When I was asked to write this column in the summer of 2007, my first reaction was, “Why me?” I felt woefully unqualified. On the other hand, I saw writing as a way to do something, however modest, to influence change that might help preserve the natural world which was increasingly at risk.

In the process of writing approximately 65 columns, I have learned much, and gradually have incorporated simple changes into my life. I have become an avid recycler, make most of my purchases locally and buy organic products whenever possible. I have been a vegetarian for over a year. I never drink bottled water. I reject disposable products of all kinds, toting my reusable bags to the supermarket, using cloth napkins and cleaning with rags. I make my own laundry detergent and use the clothesline instead of the dryer most of the year.

I’ve written about gas drilling, the tragedy of the commons, life-cycle assessment, the precautionary principle and peak oil. One of the most important lessons I learned during my research is that it is nearly impossible to glean the truth about what is good for us and for the environment because everyone seems to have a PR agent, because green-washing benefits business and because supposedly independent studies are funded by the very industries they are studying.

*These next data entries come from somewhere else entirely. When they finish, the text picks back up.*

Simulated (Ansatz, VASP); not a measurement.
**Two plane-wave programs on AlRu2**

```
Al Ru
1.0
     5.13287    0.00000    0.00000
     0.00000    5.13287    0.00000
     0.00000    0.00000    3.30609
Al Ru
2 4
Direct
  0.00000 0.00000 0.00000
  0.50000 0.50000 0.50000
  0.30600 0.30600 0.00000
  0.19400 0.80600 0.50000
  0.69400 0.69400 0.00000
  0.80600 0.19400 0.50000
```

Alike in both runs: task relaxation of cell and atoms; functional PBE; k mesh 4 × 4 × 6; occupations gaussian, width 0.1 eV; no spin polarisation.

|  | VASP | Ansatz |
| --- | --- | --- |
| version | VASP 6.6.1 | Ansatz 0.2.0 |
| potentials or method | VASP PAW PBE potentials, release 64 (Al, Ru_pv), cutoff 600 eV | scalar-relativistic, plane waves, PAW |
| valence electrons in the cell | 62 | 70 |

Unfortunately, since I began writing this column, not much has changed or improved, on the national or on the global level. In November 2008, President-elect Obama said about the pressing issue of climate change, “Delay is no longer an option, denial is no longer an acceptable response.” After quoting his encouraging words, I wrote, “Surely now we have an unprecedented opportunity to create a new and thriving economy… [by creating] millions of green-collar jobs and catalyzing private efforts to build a clean energy future.” Four years of inaction have passed since I wrote those words. The press made big news of the fact that the president devoted eight sentences (a whole eight!) to climate change in his January inaugural address. I hope my cynicism is unfounded, but there is no indication from past history that significant (or even insignificant) programs will be initiated. World powers have failed to institute large-scale change even though pollution, deforestation, depletion of resources, extreme weather and loss of biodiversity continue to devastate our interconnected natural systems.

I find it difficult to hold much hope for the future. I fear tough times ahead. Still, I try my best to do what I hope is right for the planet and its creatures. No action is insignificant, especially in our precarious situation.